Suddenly the Bird Dive-Bombed the Audience

1930 – 1932

 

Rhondda Gluyas (née Rose)

 

I went to Largs Girls School which later became St Alban’s Church of England Primary Grammar School, where Miss Baddams was the principal. While there, from 1928, for two years I regularly attended an art class conducted by Edwin Newsham on Saturday mornings in the Port Adelaide Institute. At the end of that time he suggested that I apply for a scholarship and was successful.

In 1930, I became a full-time student at the South Australian School of Arts and Crafts. The subjects included English, French, history of art, geometrical drawing and perspective as well as the art subjects – object drawing, plant, design, lettering and showcard writing, artistic anatomy, clay modelling, antique, china painting and embroidery and also museum studies.

Mary P. Harris was our class teacher – a very keen English teacher. We studied Shakespeare’s As You Like It and eventually performed it in the Botanic Gardens under several large Moreton Bay fig trees for all and sundry to witness. I was a ‘woodman’ and just made up the background numbers while the actors played out their parts.

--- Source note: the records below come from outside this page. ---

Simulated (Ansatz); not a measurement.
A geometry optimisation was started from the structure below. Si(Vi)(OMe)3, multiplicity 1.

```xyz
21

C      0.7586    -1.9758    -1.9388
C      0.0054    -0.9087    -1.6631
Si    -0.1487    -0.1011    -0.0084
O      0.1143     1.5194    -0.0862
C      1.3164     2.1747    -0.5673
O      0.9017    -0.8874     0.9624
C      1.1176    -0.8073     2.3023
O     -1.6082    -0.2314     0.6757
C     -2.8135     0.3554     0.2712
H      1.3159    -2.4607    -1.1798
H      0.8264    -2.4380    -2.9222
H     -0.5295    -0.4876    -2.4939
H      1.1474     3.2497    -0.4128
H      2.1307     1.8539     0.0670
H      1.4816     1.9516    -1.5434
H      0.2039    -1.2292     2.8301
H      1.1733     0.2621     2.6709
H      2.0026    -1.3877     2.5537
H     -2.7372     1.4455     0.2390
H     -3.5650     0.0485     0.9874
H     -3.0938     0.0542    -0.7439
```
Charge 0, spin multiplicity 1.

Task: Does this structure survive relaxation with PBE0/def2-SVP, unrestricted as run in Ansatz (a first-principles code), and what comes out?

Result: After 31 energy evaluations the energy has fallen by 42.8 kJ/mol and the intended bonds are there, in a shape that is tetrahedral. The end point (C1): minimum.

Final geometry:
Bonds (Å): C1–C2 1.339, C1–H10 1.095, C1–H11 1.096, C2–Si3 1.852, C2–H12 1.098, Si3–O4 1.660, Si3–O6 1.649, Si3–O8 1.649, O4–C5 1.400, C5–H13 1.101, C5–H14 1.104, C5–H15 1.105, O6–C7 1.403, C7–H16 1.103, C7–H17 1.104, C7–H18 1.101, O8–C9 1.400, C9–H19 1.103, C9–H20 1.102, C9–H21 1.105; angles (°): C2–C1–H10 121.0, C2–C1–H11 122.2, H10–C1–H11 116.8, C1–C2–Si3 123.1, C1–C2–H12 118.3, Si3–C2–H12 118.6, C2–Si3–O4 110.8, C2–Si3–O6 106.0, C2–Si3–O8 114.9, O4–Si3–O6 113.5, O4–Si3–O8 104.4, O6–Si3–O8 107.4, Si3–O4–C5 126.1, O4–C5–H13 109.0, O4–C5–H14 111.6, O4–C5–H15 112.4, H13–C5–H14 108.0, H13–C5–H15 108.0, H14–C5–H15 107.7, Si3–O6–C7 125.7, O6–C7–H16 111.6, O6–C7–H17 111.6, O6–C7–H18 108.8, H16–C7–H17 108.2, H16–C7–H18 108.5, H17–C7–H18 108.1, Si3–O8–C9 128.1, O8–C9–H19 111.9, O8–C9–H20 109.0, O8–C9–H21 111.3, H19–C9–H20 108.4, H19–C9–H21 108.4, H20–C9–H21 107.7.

The following year we performed Maurice Maeterlinck’s play The Blue Bird which was performed in the Australian Natives Association Hall in Flinders Street. I had three characters to play – ‘Sugar’, ‘Sleep’ and ‘The Neighbour’s Little Girl’. The ‘blue bird of happiness’ was supposed to escape from his cage and I was meant to be very upset and call out, ‘Oh, mother! He’s gone!’

But the bird (a rather large pigeon) didn’t want to and wouldn’t go. I moved to the side of the stage and repeated my lines several times while someone gently poked the bird, hoping it would fly out of its cage. Suddenly the poor bird took off, dive-bombing the audience, causing quite a stir. I declared that was going to be my very last stage appearance – and it was.

Another incident that I clearly recall is that we had three boys in our class – Gordon Johnson, Joe Byrne and (I think) Clive Brook. The walls between the classrooms were wooden partitions that went half way up to very high ceilings. A lot of area was divided with wooden screens and, because of the high fire risk, fire extinguishers were situated in each room. On this particular day, someone wondered if the fire extinguisher worked so, boys being boys, it was turned on and to everyone’s amazement an enormous jet of foam shot clear over the partition into the etching class in progress in the next room. No one could turn it off – it had to run out and by that time everything was swamped. A rather uncanny, quiet fury seemed to take over, plus a huge clean-up for the remainder of the day.

We enjoyed most of the subjects, all made interesting by dedicated teachers. Clay modelling was great and so was the antique room where we learned to draw Michelangelo’s David’s features individually – his nose, ear, mouth and eye and then the complete statue.

We were taught china painting by Lois Laughton and embroidery by Miss Prosser. Edwin Newsham and Charles Pavia did their best to instil geometrical drawing and perspective into our heads.

The Exhibition Building, where all this work took place, was later unfortunately demolished to make way for modern architecture.60 It had been the home of the School of Arts and Crafts which, in 1932, changed its name to the Girls Central Art School. In the basement of the building, we designed and prepared the scenery for The Blue Bird and rehearsed for both plays. Lots of mess and light-hearted nonsense went on during our working periods.

Behind the building was the Jubilee Oval and, during my time at art school, the Manufacturing Exhibition was held for three months. Most of the students had a full season’s ticket which enabled us to spend our lunch hours wandering around watching confectionery and furniture, among other products, being made. Very similar to Expo but on a much smaller scale.

I had to leave in October, before the end of the year because my mother said there was no opening for me there. She thought I might as well go to business college, so I went to Miss Ward’s in King William Street and then Miss Mann’s and I took to it like a duck to water. It was the middle of the depression after all. People who were good, like Marjorie Hann at the Art School and Vanessa Lambe at the GCAS, could get jobs in big stores or as teachers. For others there were few opportunities.

They were happy years and we made life-long friends. A group of old scholars still meets once a month and often chat about the Art School days – Marjorie Hann (née Fisher), Vanessa Smith (née Lambe), Mary Jones (née Harold), Pat Sherwin (née Strauss), Norma Ford (née Jefferson) and me.